Re: [PATCH V2 3/8] Support APX GPR32 with extend evex prefix

public inbox for binutils@sourceware.org
 help / color / mirror / Atom feed

From: Jan Beulich <jbeulich@suse.com>
To: "Cui, Lili" <lili.cui@intel.com>
Cc: "Lu, Hongjiu" <hongjiu.lu@intel.com>,
	"binutils@sourceware.org" <binutils@sourceware.org>
Subject: Re: [PATCH V2 3/8] Support APX GPR32 with extend evex prefix
Date: Tue, 7 Nov 2023 15:53:43 +0100	[thread overview]
Message-ID: <4aebadde-7cba-050e-d2eb-188d6216c566@suse.com> (raw)
In-Reply-To: <SJ0PR11MB56006942F1BEB2EF7BBF292C9EA5A@SJ0PR11MB5600.namprd11.prod.outlook.com>

On 03.11.2023 17:50, Cui, Lili wrote:
> --- a/gas/testsuite/gas/i386/x86-64-inval-movbe.l
> +++ b/gas/testsuite/gas/i386/x86-64-inval-movbe.l
> @@ -1,29 +1,30 @@
>  .*: Assembler messages:
> -.*:4: Error: .*
>  .*:5: Error: .*
>  .*:6: Error: .*
>  .*:7: Error: .*
>  .*:8: Error: .*
> -.*:11: Error: .*
> +.*:9: Error: .*
>  .*:12: Error: .*
>  .*:13: Error: .*
>  .*:14: Error: .*
>  .*:15: Error: .*
> +.*:16: Error: .*
>  GAS LISTING .*
>  
>  
>  [ 	]*1[ 	]+\# Check illegal movbe in 64bit mode\.
>  [ 	]*2[ 	]+\.text
> -[ 	]*3[ 	]+foo:
> -[ 	]*4[ 	]+movbe	\(%rcx\),%bl
> -[ 	]*5[ 	]+movbe	%ecx,%ebx
> -[ 	]*6[ 	]+movbe	%bx,%rcx
> -[ 	]*7[ 	]+movbe	%rbx,%rcx
> -[ 	]*8[ 	]+movbe	%bl,\(%rcx\)
> -[ 	]*9[ 	]+
> -[ 	]*10[ 	]+\.intel_syntax noprefix
> -[ 	]*11[ 	]+movbe bl, byte ptr \[rcx\]
> -[ 	]*12[ 	]+movbe ebx, ecx
> -[ 	]*13[ 	]+movbe rcx, bx
> -[ 	]*14[ 	]+movbe rcx, rbx
> -[ 	]*15[ 	]+movbe byte ptr \[rcx\], bl
> +[ 	]*3[ 	]+\.arch \.noapx_f
> +[ 	]*4[ 	]+foo:
> +[ 	]*5[ 	]+movbe	\(%rcx\),%bl
> +[ 	]*6[ 	]+movbe	%ecx,%ebx
> +[ 	]*7[ 	]+movbe	%bx,%rcx
> +[ 	]*8[ 	]+movbe	%rbx,%rcx
> +[ 	]*9[ 	]+movbe	%bl,\(%rcx\)
> +[ 	]*10[ 	]+
> +[ 	]*11[ 	]+\.intel_syntax noprefix
> +[ 	]*12[ 	]+movbe bl, byte ptr \[rcx\]
> +[ 	]*13[ 	]+movbe ebx, ecx
> +[ 	]*14[ 	]+movbe rcx, bx
> +[ 	]*15[ 	]+movbe rcx, rbx
> +[ 	]*16[ 	]+movbe byte ptr \[rcx\], bl

To avoid the need to fiddle with this file, did you consider changing
the test's command line options instead? In any event ...

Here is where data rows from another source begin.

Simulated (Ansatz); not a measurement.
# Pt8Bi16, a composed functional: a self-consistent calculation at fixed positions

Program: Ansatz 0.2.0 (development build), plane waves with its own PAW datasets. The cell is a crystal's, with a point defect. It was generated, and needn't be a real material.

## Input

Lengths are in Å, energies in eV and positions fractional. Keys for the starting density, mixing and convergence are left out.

> --- a/gas/testsuite/gas/i386/x86-64-inval-movbe.s
> +++ b/gas/testsuite/gas/i386/x86-64-inval-movbe.s
> @@ -1,5 +1,6 @@
>  # Check illegal movbe in 64bit mode.
>  	.text
> +	.arch .noapx_f
>  foo:
>  	movbe	(%rcx),%bl
>  	movbe	%ecx,%ebx

... the comment here wants expanding, to (briefly) mention the deliberate
exclusion of APX.

> --- a/opcodes/i386-dis-evex-len.h
> +++ b/opcodes/i386-dis-evex-len.h
> @@ -62,6 +62,16 @@ static const struct dis386 evex_len_table[][3] = {
>      { REG_TABLE (REG_EVEX_0F38C7_L_2) },
>    },
>  
> +  /* EVEX_LEN_0F38F2 */
> +  {
> +    { "andnS",		{ Gdq, VexGdq, Edq }, 0 },
> +  },

There's no sign of a prefix decode step here.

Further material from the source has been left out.